I have stupid data coming out of a system, it needs to be flattened.
The main csv has these columns: hostname, program_name, version_name
However, there is only one row per host, so the last two fields look like this:
program_name contents:
Word
Excel
Cognos
Mozilla
version contents (not real, just for illustrative purposes):
2.3.2
121.3.0
build 22
What's the best way to ensure things match up and to more concisely and pythonically do this.
Here is what the real code looks like, the above is mainly for demo purposes:
for row in tan_output.programs:
names = row["Name"].splitlines()
versions = row["Version"].splitlines()
if(len(names) != len(versions)):
print("NAME and VERSION from tan_programs are not equal... Exiting")
exit()
else:
for name in names:
#tan_programs.append({"Count": row["Count"], "Hostname": row["Hostname"], "Name": row["Name"], "Version": row["Version"]})

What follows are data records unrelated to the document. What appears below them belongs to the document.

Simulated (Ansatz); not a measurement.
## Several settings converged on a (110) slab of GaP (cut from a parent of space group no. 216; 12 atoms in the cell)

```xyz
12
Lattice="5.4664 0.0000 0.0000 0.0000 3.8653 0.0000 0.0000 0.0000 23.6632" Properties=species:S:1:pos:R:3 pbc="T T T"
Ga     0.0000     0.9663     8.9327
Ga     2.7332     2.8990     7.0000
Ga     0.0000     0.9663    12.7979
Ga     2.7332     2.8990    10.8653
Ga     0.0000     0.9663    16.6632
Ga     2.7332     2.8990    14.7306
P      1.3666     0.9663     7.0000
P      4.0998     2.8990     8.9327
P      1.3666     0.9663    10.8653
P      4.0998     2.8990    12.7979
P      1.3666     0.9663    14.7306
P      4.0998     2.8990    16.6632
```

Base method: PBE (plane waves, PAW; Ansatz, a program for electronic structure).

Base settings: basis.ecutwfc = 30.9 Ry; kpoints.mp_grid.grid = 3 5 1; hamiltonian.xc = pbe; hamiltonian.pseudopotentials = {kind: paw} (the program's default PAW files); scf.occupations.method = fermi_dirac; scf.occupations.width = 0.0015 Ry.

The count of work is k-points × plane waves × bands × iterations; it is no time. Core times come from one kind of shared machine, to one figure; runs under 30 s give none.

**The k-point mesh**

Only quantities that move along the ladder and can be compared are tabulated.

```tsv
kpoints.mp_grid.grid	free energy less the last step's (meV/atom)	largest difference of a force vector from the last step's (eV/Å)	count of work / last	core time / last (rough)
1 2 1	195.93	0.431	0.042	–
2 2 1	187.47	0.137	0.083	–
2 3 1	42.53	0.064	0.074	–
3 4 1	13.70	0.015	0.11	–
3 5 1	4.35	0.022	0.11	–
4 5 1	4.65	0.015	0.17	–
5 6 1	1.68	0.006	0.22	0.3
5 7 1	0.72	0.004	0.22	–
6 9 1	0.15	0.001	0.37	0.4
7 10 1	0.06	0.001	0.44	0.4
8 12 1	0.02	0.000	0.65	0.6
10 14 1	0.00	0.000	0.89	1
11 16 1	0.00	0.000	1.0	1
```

I am stuck on the bottom for loop because I feel like I should be looping thru both lists simultaneously instead of looping thru one, and then what I was going to do, use a counter to reference the second one and form the flattened data.
PS, the file is 7 gigs... so the more efficient the better e.g. if I have to use the counter, I know from experience i += 1 is 100 times more efficient than i = i + 1
Just use the Counter... unless someone has a better idea:
Its actually very fast... the slow part is inserting 8 million records into a DB on another server over the network.